Sunday, May 25, 2008

The forgotten do-nut?

The other day, someone asked about "Around like a do-nut." And Mark Irons correctly commented that it not only was published in Giant Size Mini Comics #1 (a book I edited for Eclipse Comics) but that an earlier, bean-less rectangular version was also printed in an interview in Comics Journal #201.
And then there is the one above.
It was one flier of two, that I printed up to hand out at (possibly) Petuniacon and (certainly) Chicago Comicon in 1984.
At that point in time, almost no one in the industry had any idea who I might be, beyond being a persistent letter hack and the author of a weird little fanzine.
I'm almost positive when I made the claim "Tales of the Beanworld coming soon to a shop near you" it was a combination of bluffing and wishful thinking. Because I had not yet reached the status of having my own table, I'm pretty sure all I did with the flier was make a circuit of the dealers' room and give one to every retailer or comics seller on the premises. My intent was to make a statement that there is this really weird and totally different kind of comic book coming down the pipeline. And when it comes time to place an order, perhaps the retailer might remember this handbill in some small fashion. Did it work? Who can say?
There was another flier that was given out at the same time. I'll post that one next.


Anonymous said...

I was the one who asked - I must say it was a little over my head back then, but obviously memorable.

Very interesting to hear it was a pre-publication flier. Always assumed it was an original for GSMC.

I'd be interested in the origins of this. Ostensibly conceived at the top-level, then worked in low-level Beanworld/art concerns? The other way around? Hard to say? Did it start as a flier or just a Beanworld thing that worked its way into flier form?

Reminds me of how I used to wonder about the increased beaniness of the bean-shape from the earliest stuff onward.

I like the 'BUST OUT COMIC STRIP' bold-print subliminal 'ad' at the bottom.

Actually, this could be great to use in certain literature courses. Don't worry, I wouldn't without permission, but it could be a very cool homework reading or even an in-class surprise. Unusual to have an advertisement for a piece of art done by an artist who worked in advertising.

I guess I didn't see at the time how this piece "graded" from what I called top-level stuff to low (fairly low) level stuff. Fun now though.

Brian Jacoby from Secret Headquarters, Tallahassee Florida said...
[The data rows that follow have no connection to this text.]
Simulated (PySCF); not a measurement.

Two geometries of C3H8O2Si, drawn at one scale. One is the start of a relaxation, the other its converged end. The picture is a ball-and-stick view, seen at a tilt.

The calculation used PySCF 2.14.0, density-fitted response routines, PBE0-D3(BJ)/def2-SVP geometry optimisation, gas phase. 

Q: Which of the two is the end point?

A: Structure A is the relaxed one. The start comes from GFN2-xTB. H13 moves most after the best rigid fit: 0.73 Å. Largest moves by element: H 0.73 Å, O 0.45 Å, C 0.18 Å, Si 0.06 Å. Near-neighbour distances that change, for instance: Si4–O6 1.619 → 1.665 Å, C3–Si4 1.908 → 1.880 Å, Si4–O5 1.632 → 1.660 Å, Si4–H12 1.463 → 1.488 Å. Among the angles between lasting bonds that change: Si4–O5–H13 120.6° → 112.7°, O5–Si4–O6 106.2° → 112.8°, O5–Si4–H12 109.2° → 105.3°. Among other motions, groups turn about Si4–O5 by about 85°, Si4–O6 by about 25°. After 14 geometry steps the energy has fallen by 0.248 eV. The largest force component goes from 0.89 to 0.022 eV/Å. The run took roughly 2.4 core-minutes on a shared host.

Seeing your signature in the corner reminded me to let you know that yours is one of my favorite signatures in comics, along with John Byrne's, Brian Bolland's, and Walt Simonson's

carol said...

Shades of Scott McCloud. Maybe this circular strip inspired him to write "Understanding Comics." Or at least contributed something to it.

Larry Marder said...

It's a nice sentiment, Carol, but I believe Scott was well on the road to "Understanding Comics" without me. "Do-nut" had an interesting origin, in a speak-easy in Amsterdam in 1972 that I talked about in Comics Journal #201. After I drew it, in one fell fever-brained swoop, I thought to myself, "I can do comics." It took a while though after that. Quite a while.